This brings me to Samuel Beckett and his insufferably tedious Waiting for Godot, the original existential drag responsible for the godawful smorgasbord of self-misery that has been on offer ever since. Some might point out that Marcel Proust might be the man to blame for this current narrative void, after all his In Search of Lost Time is famous for being rather non-eventful. But like Salinger, I kinda like him. Also, unlike Becket, he actually wrote his novel in French because he was French, and not because he wanted an added Existential dimension to his oeuvre that could not be achieved by chain-smoking Gauloises and staring intensely into the emptiness. Waiting for Godot or whatever its title is in the original language is therefore my top most hated over-hyped ‘classic’ followed closely, and in no particular order, by:
The Unbearable Lightness of Being, by Milan Kundera: This is post-modernism at its worst, what I label as Existential onanism. An orgy of nothingness with obscene amounts of emptiness. A non-existent story on the uneventful lives of three particularly whiny members of the chattering classes, whose shallowness is somehow made meaningful by dropping the Prague Spring in the background. As if they could give a monkey’s.

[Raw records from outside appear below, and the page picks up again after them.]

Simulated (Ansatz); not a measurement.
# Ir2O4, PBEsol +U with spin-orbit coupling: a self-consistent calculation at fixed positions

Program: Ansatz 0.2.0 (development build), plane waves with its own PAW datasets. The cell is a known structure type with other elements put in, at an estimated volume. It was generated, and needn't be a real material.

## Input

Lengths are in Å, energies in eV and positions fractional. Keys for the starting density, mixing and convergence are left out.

The Blind Assassin, by Margaret Atwood: I can’t decide whether Margaret Atwood is intentionally trying to be a parody of a 70s feminist, a Germaine Greer on steroids, or if she seriously hates all men with the venom I normally reserve for Beckett. I have read a couple of her other books, and I have yet to meet a sympathetic male character. I find her constant rallying against patriarchy quite damaging, as her worldview is often as Manichean as those held by the men she criticizes. By constantly casting women as victims and men as perpetrators, without a single character that straddles these extremes, she is perversely justifying and reinforcing the status quo.
Adam Bede, by George Eliot: The story, a showcase of staid Victorian morality, is quite bad in itself: flirty milkmaid meets downfall after seduction by country squire (I say, you’re a most becoming wench!) But this is the golden age of the omniscient narrator of course. Consequently, and to castigate the poor reader even further, if that’s possible (and George Elliot shows us it is possible), we are treated every four chapters or so to an interlude in which we are patronised to death by essays on rural topography, rural agriculture, rural infrastructure. Having to read it as part of my degree, I actually skipped all these tiresome digressions and looked them up on wikipedia instead.
The Pickwick Papers, by Charles Dickens: Yeah, I know, I’m attacking the bearded dude that was on the 10 pound note until he was replaced by Darwin (presumably Darwin was fitter). This is probably sacrilege and they might not let me through immigration next time I visit their little island. Great Expectations is a wonderful book but sometimes Dickens is like that uncle of yours, the born raconteur, who just won’t shut up after too much sherry. This is how The Pickwick Papers often feels; after a couple of amusing stories, it descends into a increasingly indulgent rambling monologue. Anyway, I always preferred Wilkie Collins.

A true classic - mostly written through an opium haze, like most classics should be.